I was Bullied

Today is World Day of Bullying Prevention.  I didn’t know that when I wrote this post for today. Weird.


I have a confession to make.  I was bullied as a kid. I never told anyone as an adult because I was afraid if they knew they would see me as weak, they would think they could bully me too.  I have a tough job where having a thick skin comes in handy. What if my clients knew I was bullied? I shudder to think what that might be like.

The reason this is important is that it has an effect on how I’ve built my suit of armor since my days of being bullied.  I’m like a female Iron Man, summoning my armor at will.

The Armor.  I do not care what people think.  Of course, I do care what people think, which is why I built the armor in the first place.  But I won’t let ‘what people think’ stop me from doing something. This has worked out well for the most part, giving me the courage to do things that others won’t.  What I missed what that the armor also blocks you from the good stuff.

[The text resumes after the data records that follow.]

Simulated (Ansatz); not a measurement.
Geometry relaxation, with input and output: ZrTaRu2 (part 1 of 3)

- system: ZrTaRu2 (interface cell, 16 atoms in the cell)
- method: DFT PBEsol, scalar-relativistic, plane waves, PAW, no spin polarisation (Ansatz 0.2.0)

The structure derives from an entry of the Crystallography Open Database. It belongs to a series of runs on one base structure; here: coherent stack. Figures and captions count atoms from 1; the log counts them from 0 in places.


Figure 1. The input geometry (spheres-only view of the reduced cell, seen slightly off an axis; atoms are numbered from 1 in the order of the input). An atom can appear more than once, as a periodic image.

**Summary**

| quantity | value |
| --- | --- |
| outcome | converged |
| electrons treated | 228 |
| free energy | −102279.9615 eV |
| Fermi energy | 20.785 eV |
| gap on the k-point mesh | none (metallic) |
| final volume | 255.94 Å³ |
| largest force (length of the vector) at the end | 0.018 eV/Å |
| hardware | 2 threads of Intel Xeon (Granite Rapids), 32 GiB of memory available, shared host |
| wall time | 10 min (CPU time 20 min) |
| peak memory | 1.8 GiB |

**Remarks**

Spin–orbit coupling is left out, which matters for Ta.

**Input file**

They tell you to develop a thick skin so things don’t get to you. What they don’t tell you is that your thick skin will keep everything from getting out, too. Love, intimacy, vulnerability.
— Viola Davis

The Better-Than Box.  I’ve taken great pains to make you think that I’m cool and always have been.  I occasionally call myself a “nerd” just so I’m covered in case you notice. Have I made you feel like I’m better than you?  Mission accomplished. If I’m better than you, nothing you can say will hurt me.

I was hugely motivated to prove that I’m worthy, to prevail over the bullies. And years later, I am in fact more successful than the bullies. But really, who cares? I feel sad when I see what has become of these people. The payoff just isn’t there for me.

Bully someone else.  I’ve asked myself if I’ve bullied others as a result.  Maybe I have. At the very least, I have judged people harshly as a result. I’ve heard that this is a common phenomenon. Why? I don’t want people to feel how I felt. It’s more of a protective measure. I am not seeing you as a victim, I’m seeing you as a potential bully.   

The Fear.  The fear that I carry with me, is that no matter how good, smart or successful I am, someone can always say “you’re ugly/nerdy/fat” and nothing else will matter.  You may know of politicians who prey on these fears. It’s powerful.

Bullies at work.  Bullies at work don’t come in the same package as bullies in the schoolyard. They’ve evolved, but they’re still there. Using shame as an influence tool is bullying.  Yelling and interrupting to get people to back down is bullying. I vow to call it out and shut it down.  I vow to call on my Iron Man armor and use it to end bullying at all ages.